River Wensum SSSI
|Site of Special Scientific Interest|
The river at Lenwade
|Area of Search||Norfolk|
|Area||971.9 (ac) 393.3 (ha)|
|Location map||English Nature|
The River Wensum SSSI is a 'whole river' Site of Special Scientific Interest located on the River Wensum that flows through the English county of Norfolk. The river was designated a SSSI in 1993 and a Special Area of Conservation SAC in 2000. It covers 44 miles (71 km) of the Upper Wensum from its source close to South Raynham downstream to Hellesdon Mill an area of 971.9 acres (393.3 ha).
The Wensum's upper reaches are fed by springs that rise from chalk and was selected as being one of the best examples of a lowland chalk and oolite river type III. There are four species of European importance in the river; the bullhead, the brook lamprey, the white-clawed crayfish and Desmoulin's whorl snail. In addition the river holds 100 plant species including water crowfoot and water starwort
After many years of decline a survey was commissioned by Natural England in 2002. It showed that the ecological condition of the river had declined. The principal reasons for this were water quality and siltation. Water quality has been addressed and was improving, but the physical character of the river needs to be restored. In 2008, a partnership known as the River Wensum Restoration Strategy (RWRS) was formed between; Environment Agency; Water Management Alliance and Natural England to restore the physical functioning of the Wensum. The 2002 report found that fourteen redundant water mills along the Wensum as having the most significant factor affecting morphology of the river channel, with 67% of the river backed up behind these structures. As a priority, the strategy recommended the lowering, removal or bypassing of these structures to allow more of the river to function naturally. Since 2008, the (RWRS) has made several improvements to the river. The holistic whole river approach with co-operation from land owners, fisheries managers and other organizations has seen ongoing projects ranging from restoring gravel glides to removing silt.

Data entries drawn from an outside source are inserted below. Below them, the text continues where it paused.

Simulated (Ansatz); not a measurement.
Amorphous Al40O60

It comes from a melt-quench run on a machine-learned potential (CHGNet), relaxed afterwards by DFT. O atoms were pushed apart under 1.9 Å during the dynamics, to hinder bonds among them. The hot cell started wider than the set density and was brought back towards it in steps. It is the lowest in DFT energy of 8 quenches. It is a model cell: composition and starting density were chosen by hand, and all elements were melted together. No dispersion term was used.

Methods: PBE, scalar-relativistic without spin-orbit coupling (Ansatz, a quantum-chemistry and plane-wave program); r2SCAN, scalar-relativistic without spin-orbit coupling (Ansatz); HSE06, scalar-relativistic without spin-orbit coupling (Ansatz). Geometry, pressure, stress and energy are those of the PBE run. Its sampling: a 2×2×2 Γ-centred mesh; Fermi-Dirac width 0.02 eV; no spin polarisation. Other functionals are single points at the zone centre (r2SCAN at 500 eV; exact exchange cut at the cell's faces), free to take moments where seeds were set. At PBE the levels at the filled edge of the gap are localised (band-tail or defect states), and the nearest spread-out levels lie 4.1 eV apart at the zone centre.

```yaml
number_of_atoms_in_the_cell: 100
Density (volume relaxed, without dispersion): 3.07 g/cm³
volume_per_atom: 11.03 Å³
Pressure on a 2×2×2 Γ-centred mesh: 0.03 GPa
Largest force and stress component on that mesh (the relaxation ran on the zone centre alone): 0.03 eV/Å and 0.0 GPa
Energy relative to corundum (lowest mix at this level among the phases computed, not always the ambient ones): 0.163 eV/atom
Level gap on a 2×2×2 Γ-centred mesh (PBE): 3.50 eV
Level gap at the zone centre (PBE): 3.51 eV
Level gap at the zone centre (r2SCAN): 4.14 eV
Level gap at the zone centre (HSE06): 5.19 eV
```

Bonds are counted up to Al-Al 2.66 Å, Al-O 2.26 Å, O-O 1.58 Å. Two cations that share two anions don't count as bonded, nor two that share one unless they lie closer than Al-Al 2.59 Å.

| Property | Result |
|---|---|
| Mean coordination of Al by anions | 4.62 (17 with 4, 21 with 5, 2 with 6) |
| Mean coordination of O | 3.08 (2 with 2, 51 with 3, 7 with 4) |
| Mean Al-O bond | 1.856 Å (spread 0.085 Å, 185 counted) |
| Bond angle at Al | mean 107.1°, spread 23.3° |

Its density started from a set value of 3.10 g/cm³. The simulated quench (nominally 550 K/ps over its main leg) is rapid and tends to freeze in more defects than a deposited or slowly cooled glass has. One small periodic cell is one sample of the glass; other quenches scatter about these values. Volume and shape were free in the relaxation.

The Norfolk Anglers Conservation Association (NACA) carried out a successful river habitat restoration at their Sayers Meadow fishery at Lyng in the early 1980s. After dredging and a major abstraction pipeline had a detrimental effect on the Costessey Point fishery, the association has taken action to restore this well known water. The ongoing work will be used as a blueprint for future river conservation projects.